Jan. 20--The snakeskin-like hood of the Dodge Dart Carbon Fire caught Dem Glenn's eye.
"That is awesome. It's beautiful," said Glenn, 45, of Portage near Kalamazoo. "That looks like a black pair of jeans."
The sporty four-door with gloss black wheels wasn't the reason Glenn, her daughter, Grace Peguese, 12, and her mother, Mary Glenn, 67, of Taylor were at the 2013 North American International Auto Show on Saturday -- the first day the massive auto extravaganza was open to the public -- but they were impressed.
Glenn said she wanted to see the new Chevrolet Corvette; it's her screen saver at work. Her daughter wanted to see the Maseratis and Ferraris.
Those models are among the 35 brands on display at Cobo Center during the show, which runs through Jan. 27.
Marc Harlow, a spokesman for the show, said first-day attendance was 103,126, a nearly 12% increase over last year's total of 92,106, and the best first-day showing in eight years. The total attendance last year was 770,932.
"The weather was very, very cooperative," Harlow said. "People were dying to see the Corvette, I'm sure. Just a whole bunch of great sheet metal on the auto show floor."
He expects the strong number of guests to continue through Monday's holiday in honor of Dr. Martin Luther King Jr. and the rest of the week.
The public show and previews generate about $375 million in economic impact for the region, he added.
On Saturday, the stimulation factor was high as crowds pressed to get a glimpse of cool rides showcased by glitzy models, pumping music and even disco balls. Detroiter Jason Scott, 36, and his 5-year-old son, Jason Jr., tried out their spokesmodel skills in front of a red 2013 Ford Taurus SHO.

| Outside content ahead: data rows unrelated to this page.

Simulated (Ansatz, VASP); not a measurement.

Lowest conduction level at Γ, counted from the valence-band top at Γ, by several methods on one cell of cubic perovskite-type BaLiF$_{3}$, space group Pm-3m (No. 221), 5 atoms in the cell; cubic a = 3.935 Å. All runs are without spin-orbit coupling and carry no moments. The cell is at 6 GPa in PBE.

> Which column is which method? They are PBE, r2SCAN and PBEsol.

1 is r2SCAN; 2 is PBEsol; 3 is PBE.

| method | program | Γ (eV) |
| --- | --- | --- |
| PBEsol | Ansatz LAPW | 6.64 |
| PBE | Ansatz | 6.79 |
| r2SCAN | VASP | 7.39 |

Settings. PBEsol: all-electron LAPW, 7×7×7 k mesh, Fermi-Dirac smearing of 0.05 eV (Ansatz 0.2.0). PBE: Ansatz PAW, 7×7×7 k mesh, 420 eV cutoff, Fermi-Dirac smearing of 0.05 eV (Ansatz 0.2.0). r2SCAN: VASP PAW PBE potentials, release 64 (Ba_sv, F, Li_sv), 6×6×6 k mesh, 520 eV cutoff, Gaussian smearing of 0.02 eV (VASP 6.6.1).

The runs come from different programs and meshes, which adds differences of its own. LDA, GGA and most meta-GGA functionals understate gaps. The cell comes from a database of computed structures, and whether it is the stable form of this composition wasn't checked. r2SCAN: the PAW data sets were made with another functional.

Reading from a TelePrompTer, the senior Scott made his best sales pitch describing what makes the vehicle special. Along the way, he threw in a few comic poses for effect that would be captured on video and sent to him for viewing later via an e-mail link.
Scott said he has come to the show since he was a kid, when his uncle, a Chrysler worker, would get free tickets for the family. Scott was excited to bring his son for the first time this year.
"To me, it's a way for me and my son to get away," he said, calling it a good bonding experience.
Tammy Kibedy, 43, of Woodhaven said she and her husband, Alex, have made the show a family outing since son Drew, 12, was a toddler.
On Saturday, Drew was eyeballing the Jeep Wrangler, dreaming of off-roading in one someday.
"What's that place in the U.P., with the dunes?" he asked his mom, not realizing that Sleeping Bear Dunes National Lakeshore is in the Lower Peninsula -- and a federally protected park.
A $155,000 black Jaguar grabbed Leonte Bivins' attention. The 24-year-old Detroit native said he's a Jaguar and Porsche fan. Oh, and he likes Bentleys, too.
Bivins comes every year to see what the designers have come up with.
"I like creativeness," he said. "They do come out with some nice concept cars."
And although Eldrige Gondo, 23, of Dearborn provides technical support for programming software in General Motors vehicles, he was dreaming about the lines and feel of the new Mercedes-Benz E-Class.
"It makes you feel like you have money," he said.
Canadians Stephen Gottfried, 50, of Kitchener, Ontario, and Dan Armstrong, 46, of Strathroy, Ontario, haven't missed a show together in 22 years, since shortly after they met through a Studebaker club.
"It's the love of cars -- old and new cars," said Armstrong, who was impressed with the Porsche Boxster. Gottfried liked the lines of the new, sleek, performance-oriented Lexus LFA.
The show resembles a reunion for Brandy Lee, 39, of Shelby Township, a talent supervisor at Jaguar who has been interacting with auto show guests and training dealership employees all over the U.S. for 14 years.
"We have people come in from New York, Dallas, all over Canada," said Lee. "They do feel they've formed a relationship with me and the brand."
In between, she hears all kinds of comments as she shows off the cars.
"It's still the generic, 'Do you come with the car?' " she said. "At this point, I just smile. You've got to be a little more charming and creative than that."
But car displays weren't the only attraction at the show.
Hands-on activities also abounded.
At the Mazda Raceway Ridealong racing simulator, experiences differed a bit for two riders who had just spent several minutes strapped into racing seats that moved up, down and around as their virtual car sped through a race course.
"I like it. It was a really smooth ride," said Trevor Bennet, 41, of Windsor. His 9-year-old son, Jackson Bennet, liked it, too, but he said, "It was actually kind of bumpy."
Historical re-enactors even found their way to the show.
Jordan Whalen, 29, was one of eight actors portraying Henry Ford at the age of 40.
He recently moved to New York, but came back to Detroit for the show. He lived in Midtown for four years when he attended Wayne State University.
The auto show is quite impressive, he said.
"It's a wide array of wonderful distractions," he said.